Forest fires have been spreading across the region and the drier climate has not been helpful in controlling them. While there are many side effects of forest fires, one is that they are causing delays in homeowners getting insurance on their homes or property.
John Homer, owner of Causeway Insurance in Fort Frances, said it is tough for those looking for insurance in affected areas as almost all insurance contracts cannot knowingly bind anything that is within a 50 km radius from a forest fire.
Homer said finding insurance has mainly affected those in rural areas and tourist resorts.
Not only can they not insure homes within a certain kilometer radius of a fire, they also cannot make any policy change which includes adding anything to a policy, Homer said.
While not being able to dole out insurance or change policies is frustrating for property owners, Homer adds that it is also a hindrance to them and other brokers as it prevents them from bringing in more business. Homer said they are fielding around five to 10 phone calls a week concerning the forest fires.
“At times we have to tell [customers] you have to wait. Earlier in the summer there were probably about five or six that we couldn’t increase the limits,” Homer said.
Homer adds they have not had many issues with insurance in Fort Frances as there are no forest fires in the surrounding area but that issues arise the further out of town you are and the closer you are to the fires.
Homer said he actively looks at the forest fire map to inform his staff where they cannot insure people.
“It’s tough because you can’t blame the insurance company. They’re not going to want to take on a new risk and insure something for $400,000 on the event that it’s going to burn down three weeks later or a month later,” Homer said.
By Monday afternoon, there were no new fires confirmed in the northwest region.
As of Monday, there were 82 active fires in the northwest region. Ten fires were not under control, four fires were being held, nine fires were under control and 59 fires were being monitored.

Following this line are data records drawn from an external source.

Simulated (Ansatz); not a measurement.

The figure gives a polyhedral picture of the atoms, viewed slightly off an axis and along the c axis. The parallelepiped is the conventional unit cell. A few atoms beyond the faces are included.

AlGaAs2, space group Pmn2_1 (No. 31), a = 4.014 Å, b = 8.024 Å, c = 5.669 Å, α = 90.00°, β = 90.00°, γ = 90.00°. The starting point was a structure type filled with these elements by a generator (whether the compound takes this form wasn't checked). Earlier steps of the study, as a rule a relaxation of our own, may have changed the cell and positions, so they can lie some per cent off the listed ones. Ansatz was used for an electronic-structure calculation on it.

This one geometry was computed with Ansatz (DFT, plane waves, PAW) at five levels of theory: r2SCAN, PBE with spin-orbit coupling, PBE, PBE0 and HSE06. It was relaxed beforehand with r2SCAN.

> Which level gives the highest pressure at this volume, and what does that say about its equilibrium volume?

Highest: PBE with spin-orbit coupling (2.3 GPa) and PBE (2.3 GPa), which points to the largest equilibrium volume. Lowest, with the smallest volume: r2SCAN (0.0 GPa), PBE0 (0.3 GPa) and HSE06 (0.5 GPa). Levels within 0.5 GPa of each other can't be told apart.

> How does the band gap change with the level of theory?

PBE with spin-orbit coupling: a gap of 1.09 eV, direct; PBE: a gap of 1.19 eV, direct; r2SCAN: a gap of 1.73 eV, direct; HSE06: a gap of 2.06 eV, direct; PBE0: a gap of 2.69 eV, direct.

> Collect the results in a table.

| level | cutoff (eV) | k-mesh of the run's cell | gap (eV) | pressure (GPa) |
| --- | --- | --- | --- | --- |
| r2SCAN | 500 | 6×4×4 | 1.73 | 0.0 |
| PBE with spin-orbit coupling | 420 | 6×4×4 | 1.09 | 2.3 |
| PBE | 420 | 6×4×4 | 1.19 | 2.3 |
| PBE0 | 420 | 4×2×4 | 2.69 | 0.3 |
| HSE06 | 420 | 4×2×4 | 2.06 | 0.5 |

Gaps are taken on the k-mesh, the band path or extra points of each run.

The fire hazard is mainly low to moderate, with areas of high hazard in the districts of Thunder Bay and Nipigon.
The unfortunate reality is that homeowners are at the mercy of nature, Homer said, adding that forest fires are not the only thing effecting insurance rates.
“Home insurance has paid out way more in claims than they typically do not even from the fires but because everybody’s got their chargers at home,” Homer said. “That’s also caused property insurance prices to skyrocket. Then when you couple it with this kind of weather we’re getting, it’s bad.”
As cooler weather is on the horizon and the flames of forest fires begin to cool, Homer said insurance will be easier to obtain. But for now, it is a waiting game.